I mentioned this in my last post and could not resist it. It is based on a 2009 paper by Herzog & Hertwig, “The Wisdom of Many in One Mind Improving Individual Judgments With Dialectical Bootstrapping.” How can a set of individually mediocre estimates become superior when averaged? The secret is a statistical fact that, although well known in measurement theory, has implications that are often not intuitively evident . A subjective quantitative estimate can be expressed as an additive function of three components: the truth (the true value of the estimated quantity), random error (random fluctuations in the judge’s performance), and systematic error (i.e., the judge’s systematic tendency to over- or underestimate the true value). Averaging estimates increases accuracy in two ways: It cancels out random error, and it can reduce systematic error. This reminds me of Scott Page’s diversity prediction theorem which simply states that the crowd’s error = avg error- diversity. I expect to look at systematic error and diversity in future posts, but for now how can we conduct a dialogue with ourselves and improve our predictions?
This can be illustrated using the concept of bracketing. If two estimates are on the same side of the truth (i.e., do not ‘‘bracket’’ the true value), averaging them will be as accurate, on average, as randomly choosing one estimate. But if two estimates bracket the true value (i.e., one overestimates it and the other underestimates it), averaging the two will yield a smaller absolute error than randomly choosing one of the estimates. Assume that the true value is 100, and two judges estimate it to be 110 and 120, erring by 10 and 20 units, respectively. Randomly choosing between their estimates gives an expected error of 15, whereas averaging the estimates results in 115, which is also off by 15. Now assume that the second judge’s
estimate is 80, rather than 120. In this case, although the two judges’ estimates have the same absolute errors as before, they lie on opposite sides of the true value. Because the second estimate still errs by 20 units, one can again expect an absolute error of 15 when choosing randomly between the two estimates. Averaging them, however, gives 95, an error of only 5 units! Averaging, therefore, dominates the strategy of choosing randomly between two estimates: Without bracketing, averaging is as accurate as random choice, and with bracketing, averaging beats random choice. Bracketing can arise from random error or different systematic errors. Consequently, a low correlation among the errors of a set of judges virtually guarantees bracketing, making the average estimate more accurate than an estimate by a randomly selected judge.

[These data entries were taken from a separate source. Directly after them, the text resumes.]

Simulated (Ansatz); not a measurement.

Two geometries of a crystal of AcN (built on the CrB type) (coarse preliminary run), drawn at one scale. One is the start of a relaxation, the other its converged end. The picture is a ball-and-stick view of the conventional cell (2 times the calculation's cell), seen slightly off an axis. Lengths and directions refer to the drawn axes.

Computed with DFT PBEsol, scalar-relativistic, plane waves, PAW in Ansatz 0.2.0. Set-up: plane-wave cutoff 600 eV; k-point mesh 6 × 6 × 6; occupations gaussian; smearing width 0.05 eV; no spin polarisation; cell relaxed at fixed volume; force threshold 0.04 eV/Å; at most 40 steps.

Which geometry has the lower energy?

Herzog and Hertwig’s thesis is that it is possible to reduce estimation error within one person by averaging his or her first estimate with a dialectical second estimate that is at odds with the first one. How can one elicit a dialectical estimate that is likely to fall in the gain range? Herzog and Hertwig propose that any technique that prompts people to generate the dialectical estimate using knowledge that is at least partly different from the knowledge they used to generate the first estimate can suffice. Retrieving different but plausible information makes it likely that the second estimate will be sufficiently accurate to fall inside the gain range and that its error will be different from that of the first estimate, perhaps even causing the second estimate to fall on the opposite side of the true value, producing bracketing. This proposal builds upon insights from debiasing research which prompt people to consider knowledge that was previously overlooked, ignored, or deemed inconsistent with current beliefs by, for example, asking them to think of reasons why their first judgment might be wrong.
Is dialectical bootstrapping more than a theoretical possibility, and if so, how well does it work? The authors examined these questions in an empirical study in which participants first gave estimates in response to a set of questions and then generated dialectical estimates. The 105 Participants were students at the University of Basel. Each participant was randomly assigned to one of two conditions. In both conditions, participants first generated their estimates without
knowing that they would be asked later to generate a second estimate. In the dialectical-bootstrapping condition, participants were then asked to give dialectical estimates:
First, assume that your first estimate is off the mark. Second, think
about a few reasons why that could be. Which assumptions and
considerations could have been wrong? Third, what do these new
considerations imply? Was the first estimate rather too high or too
low? Fourth, based on this new perspective, make a second,
Figure 2 summarizes the results. “Repeated” is based on the same person’s response without the dialectical prompting set out above, and “other person’s” includes the response of an additional random person. As you can see, dialectical bootstrapping improved performance by about 4%.
Part of the wisdom of the many resides in an individual mind. Are there ways of improving on mere reliability gains apart from using the consider-the-opposite strategy employed by Herzog and Hertwig? They suggest that increasing the time delay between two repeated estimates also boosts gains produced by averaging. Dialectical bootstrapping is a simple mental tool that fosters accuracy by leveraging people’s capacity to construct conflicting realities. The authors do not claim that people spontaneously make use of this tool. Rather, they suggest that after learning to generate good estimates based on different knowledge anyone can benefit from dialectical bootstrapping. Although limited to the domain of quantitative estimates and predictions, this mental tool has a versatility stemming from its general statistical rationale.
Herzog, S.M., & Hertwig, R. (2009). “The Wisdom of Many in One Mind Improving Individual Judgments With Dialectical Bootstrapping.” Psychological Science, Vol 20, No. 2. 231-237.